The Reason Why Some Scientists Think Dinosaurs Ate Rocks

It can be difficult to comprehend that dinosaurs lived millions of years ago, especially when researchers are still finding new ways in which these giant animals impacted the earth. According to an article published in Live Science, we now know that dinosaurs were migratory animals. Fossilized dinosaur teeth taught researchers that they would migrate hundreds of miles to find food and water.

What's even more surprising is that researchers are still uncovering new ways these dinosaur migrations have left their mark. Fossilized dinosaurs aren't the only pieces of history that tell us what went on all those years ago. Geologists spend their time working tirelessly to learn as much as possible through rocks, and a team of geologists came across something quite interesting when conducting a study on a series of rocks that turned up in a landscape far from where they originally belonged. How were these rocks found so far from their previous home? Well, studies show that dinosaurs are to blame.

Gastrolith stones originally found in Wisconsin turned up in Wyoming

In a study published in Terra Nova journal and cited in Live Science, it was discovered that gastroliths or pink quartzite that had been found in Wyoming originally came from Wisconsin, over 1,000 miles away. Josh Malone, lead researcher and graduate student in the Jackson School of Geosciences at the University of Texas Austin believes that these gastroliths were transported by way of dinosaurs. More specifically, in the dinosaur's stomach.

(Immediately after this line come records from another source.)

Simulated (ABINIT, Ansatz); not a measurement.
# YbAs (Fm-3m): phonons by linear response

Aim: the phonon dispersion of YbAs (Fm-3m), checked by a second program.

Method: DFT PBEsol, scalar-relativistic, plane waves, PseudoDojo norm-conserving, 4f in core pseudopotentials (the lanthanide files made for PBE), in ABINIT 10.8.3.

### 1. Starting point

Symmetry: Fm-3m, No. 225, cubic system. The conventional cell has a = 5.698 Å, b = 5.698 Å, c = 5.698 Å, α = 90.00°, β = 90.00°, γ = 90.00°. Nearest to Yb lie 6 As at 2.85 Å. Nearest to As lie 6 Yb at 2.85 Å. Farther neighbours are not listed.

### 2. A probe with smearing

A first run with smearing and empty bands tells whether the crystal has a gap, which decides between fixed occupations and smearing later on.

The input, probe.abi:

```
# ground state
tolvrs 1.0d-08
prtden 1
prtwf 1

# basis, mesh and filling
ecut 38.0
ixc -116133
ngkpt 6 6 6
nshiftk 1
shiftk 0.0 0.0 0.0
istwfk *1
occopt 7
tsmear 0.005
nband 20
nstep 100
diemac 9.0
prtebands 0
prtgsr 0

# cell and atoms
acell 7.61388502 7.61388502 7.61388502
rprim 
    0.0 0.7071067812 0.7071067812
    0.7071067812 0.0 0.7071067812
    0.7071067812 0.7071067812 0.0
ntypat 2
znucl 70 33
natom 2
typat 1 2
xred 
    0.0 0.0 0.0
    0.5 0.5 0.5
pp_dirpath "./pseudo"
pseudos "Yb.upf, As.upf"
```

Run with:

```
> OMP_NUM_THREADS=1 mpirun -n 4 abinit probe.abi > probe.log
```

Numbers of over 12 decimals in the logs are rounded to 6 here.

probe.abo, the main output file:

The study is evidence of one of the longest known dinosaur migrations. The pink quartzite that was found in Wyoming is usually only be found in sparse locations around the United States. The study in Terra Nova journal explains that sauropods most likely consumed these stones in an effort to assist their digestive tract before being transported during the animal's migration. The gastroliths were initially found by Malone and his father in mudstones while out in Wyoming. Being swallowed by these giant dinosaurs would likely explain the smooth surface of the stones after so many years, per The New York Times.

Researchers learned more about these stones by crushing them

Josh Malone and the rest of the research team learned that the pink quartzite rocks that had been discovered weren't found in proximity to dinosaur bones. To get a better understanding, the rocks were then crushed into a dust-like form to study the zircon crystals within. Zircon crystals are a tough substance that can withstand time. According to a National Geographic article, some zircon crystals are now nearly 4.4 billion years old, and the article describes them as ​​"tiny time capsules that retain the chemical fingerprints of this extremely early time."

These fingerprints allowed Malone's research team to learn that the age of the stones found in Wyoming matched the age of the rocks in Wisconsin. According to Malone, this finding led to the theory that these rocks were eaten by dinosaurs before a migration. "We used that to hypothesize that these rocks were ingested somewhere in southern Wisconsin and then transported to Wyoming in the belly of a dinosaur," Malone said via The New York Times.

While some remain skeptical on the subject, the rocks had to move somehow, and the theory has yet to be disproved. However, even if it is just a theory at this point, the study is what led Malone into the realm of geology, no doubt to make more new discoveries.